But he continued to work from his home in Winnetka.

And he kept an optimistic attitude.

“He was very cheerful,” said Judge Richard A. Posner, who joined the 7th Circuit two years after Cudahy. “Also, he was perfectly mentally lucid.”

Another colleague, Judge William J. Bauer, had the same take on the matter.

“His mind was sharp as a tack,” Bauer said.

He said Cudahy also continued to display the qualities he brought with him to the bench 36 years ago.

“He was a gentleman through and through,” Bauer said, “and a very nice man.”

Cudahy died Tuesday of cardiac arrest. He was 89.

Cudahy was born in Milwaukee in 1926. He was, Bauer said, “a big cheese in Wisconsin.”

In 1887, his father’s family had established a meatpacking business called Patrick Cudahy Inc. It was based in the Wisconsin town of Cudahy.

The company now is the Patrick Cudahy division of Smithfield Foods Inc.

Although his family was wealthy, Cudahy’s childhood was not an easy one.

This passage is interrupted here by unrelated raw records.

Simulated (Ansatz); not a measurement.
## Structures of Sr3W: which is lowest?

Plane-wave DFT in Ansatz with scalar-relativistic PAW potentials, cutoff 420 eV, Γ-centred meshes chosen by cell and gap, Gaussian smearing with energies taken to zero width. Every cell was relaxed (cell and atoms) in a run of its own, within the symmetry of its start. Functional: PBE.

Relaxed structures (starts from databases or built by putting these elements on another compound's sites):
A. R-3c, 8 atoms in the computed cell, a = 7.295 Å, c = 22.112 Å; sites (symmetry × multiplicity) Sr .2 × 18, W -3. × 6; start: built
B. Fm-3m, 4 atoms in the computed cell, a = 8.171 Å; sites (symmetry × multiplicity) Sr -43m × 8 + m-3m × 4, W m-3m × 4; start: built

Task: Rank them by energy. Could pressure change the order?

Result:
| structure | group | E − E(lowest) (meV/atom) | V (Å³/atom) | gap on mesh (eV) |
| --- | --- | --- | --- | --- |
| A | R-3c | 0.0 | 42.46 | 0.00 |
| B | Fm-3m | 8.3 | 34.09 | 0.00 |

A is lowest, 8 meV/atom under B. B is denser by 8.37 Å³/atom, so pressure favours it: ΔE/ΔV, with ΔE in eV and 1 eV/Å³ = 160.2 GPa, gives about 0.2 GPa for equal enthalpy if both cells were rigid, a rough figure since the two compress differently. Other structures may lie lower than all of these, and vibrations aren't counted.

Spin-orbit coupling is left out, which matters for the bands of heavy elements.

His parents split up when he was 3 years old and divorced several years later following a bitter battle over custody of their son.

Although his mother was not found to be an unfit parent, Cudahy said in a 2004 interview, a trial judge awarded custody to his father. His father was a good parent, Cudahy said, “but I don’t think he had any great insight into what was good or bad about kids.”

The interview was conducted by 7th Circuit Executive Collins T. Fitzpatrick, the top administrator of the federal courts in Illinois, Indiana and Wisconsin. A bound copy of it is available in the William J. Campbell Library at the federal courthouse.

Cudahy earned an undergraduate degree in 1948 at the U.S. Military Academy at West Point, N.Y., and then served in the Army until 1951.

After earning a J.D. in 1955 at Yale Law School, Cudahy served as a law clerk to Judge Charles E. Clark of the 2nd Circuit.

In 1956, Cudahy joined the U.S. State Department’s Office of Legal Advisor in Washington, D.C.

He was in private practice in Chicago from 1957 to 1960 and returned to Wisconsin in 1961 to become president and chief executive officer of his family’s meatpacking business.

While running the business over the next 10 years, Cudahy also taught, first as a lecturer at Marquette University Law School and then as a visiting professor of law at the University of Wisconsin.

He also was involved in politics, serving as chairman of the Wisconsin Democratic Party from 1967 to 1968 and running unsuccessfully for state attorney general in 1968.

In 1972, Cudahy went into private practice in Milwaukee.

He was not “overly happy” in the practice, he said in the interview with Fitzpatrick, and so was pleased when he was appointed that year to the Wisconsin Public Service Commission.

As a commissioner and later chairman, Cudahy took part in decisions involving environmental issues, the pricing of public utilities and nuclear power.

In 1976, Cudahy went into private practice in Washington, D.C. He also lectured at the George Washington University School of Law.

President Jimmy Carter appointed Cudahy to the 7th Circuit in 1979. He took senior status in 1994.

A colleague on the appeals court, Judge David F. Hamilton, served as Cudahy’s law clerk from 1983 to 1984.

“Having my first legal job with him was a great gift to me,” Hamilton said. “He was a brilliant and humane judge.”

Hamilton also was pleased to later serve on the bench with Cudahy. He learned “an awful lot about the law and judging” from Cudahy, Hamilton said.

Cudahy also wrote frequently on environmental law and public energy law.

In 1998, Chief Justice William H. Rehnquist of the U.S. Supreme Court appointed Cudahy to a two-year term on the independent counsel panel.

The panel appointed independent counsels to look into allegations of misconduct against specified government figures. The panel was replaced by the Justice Department’s Office of Special Counsel.

His first wife, Ann, died in 1974.

He later married Janet, whose late husband had died several months before Ann.

In the interview with Fitzpatrick, Cudahy said a doctor who had treated Ann invited him and Janet to dinner.

He thought, Cudahy said, that the doctor “was trying to promote something there.”

And he suspected — although he had no proof — that Ann as she was dying might have suggested the doctor arrange the meeting, Cudahy said.

Cudahy had seven children. Services are pending.

Today, Chief Judge Diane P. Wood of the 7th Circuit described Cudahy as “an extraordinary person.”

“We are not going to see his like again,” she said. “Judge Cudahy was a person who, throughout his career, gave back to society, gave back to the people around him.”

“We are all going to miss him very much.”